Playing the Indian Card

Saturday, June 06, 2020

Extraordinary Academic Delusions and the Madness of Crowds





That Shakesperian rag--
Most intelligent, very elegant,
That old classical drag
Has the proper stuff
The line, "Lay on MacDuff"
Desdemona was the pampered pet
Romeo loves his Juliet
And they were some lovers
You can bet, and yet
I know if they were here today
They'd Grizzly Bear in a different way
And you'd hear old Hamlet say
"To be or not to be"
That Shakesperian rag...
The New York Times published an op-ed by Senator Tom Cotton suggesting President Trump should invoke the Insurrection Act if the rioting continues. An obvious point. Other Times columnists immediately branded the piece “Fascist,” there was apparently a general staff insurrection, and the paper apologized for allowing it into print. They promised never again to host such reprehensible opinions. In Canada, Stockwell Day, former leader of the Alliance, patriotically insisted on a CBC panel that there was no systemic racism in Canada. He was apparently promptly thrown off several corporate boards for this heresy.

If opinions someone in power disagrees with are going to be aggressively censored like this, democratic government will not be possible, because political discourse will not be possible. Especially if it includes opinions, like those of Day or Cotton, that are held by a majority of the people; especially opinions expressed by active politicians.

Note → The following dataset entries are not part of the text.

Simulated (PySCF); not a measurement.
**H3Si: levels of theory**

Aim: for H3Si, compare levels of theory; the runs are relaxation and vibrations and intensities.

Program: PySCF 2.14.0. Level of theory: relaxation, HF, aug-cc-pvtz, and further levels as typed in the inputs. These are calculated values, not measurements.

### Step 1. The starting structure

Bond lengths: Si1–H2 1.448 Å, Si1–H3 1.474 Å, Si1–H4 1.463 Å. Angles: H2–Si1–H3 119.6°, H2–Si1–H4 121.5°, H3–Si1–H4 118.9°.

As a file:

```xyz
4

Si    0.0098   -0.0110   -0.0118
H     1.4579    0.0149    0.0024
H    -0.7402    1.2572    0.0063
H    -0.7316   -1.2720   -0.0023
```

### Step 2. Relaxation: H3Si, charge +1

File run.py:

Tim Pool seems convinced this must now end in civil war; that civil war has already begun. It seems to me that is an optimistic scenario. It is more likely, at least in Canada, to end in either totalitarian government or social chaos and a “failed state.”

A bit more hopefully, it also seems to me likely that this latest extreme intolerance is a matter of mass hysteria. Calls to defund the police? That seems almost self-evidently irrational. That means, in effect, no government, and social chaos in one easy step. And how about this for tight reasoning: a week ago, it was deliberate murder to allow businesses to reopen. But now it is Fascist to break up gangs of tightly-clumped people getting physical and touching things in the streets. Words are violence, just as they were a week ago, but looting and destroying property is not violence?

War is peace? Assault is “peaceful protest”?

This is hysteria. People are acting out of blind emotion, without thinking things through.

Everyone saw the video of George Floyd being killed. Anger is a natural reaction. I felt it too. Finding someone to blame and punish is also a natural reaction, but an unworthy one. That is how scapegoating starts. A large proportion of the population is now a lynch mob looking for someone to hurt. Many others are going along and miming the slogans, spraypainting “BLM” on their boarded-up storefronts and publicly kneeling, for fear of the mob turning on them.

But here’s the big new problem: this time around, the mob isn’t only in the streets. It has taken over the newsrooms, the boardrooms, the government offices, the legislatures, even, it seems, the military. There is almost no leadership left taking that sober second look, weighing the facts, keeping it all within the established systems, and urging the mob to calm down. Only a small and embattled minority, themselves in danger of being lynched: the Tom Cottons, the Trumps, the Rand Pauls, the Candace Owens, the Stockwell Days.

The Ralphs are dangerously outnumbered by Jack and the choir.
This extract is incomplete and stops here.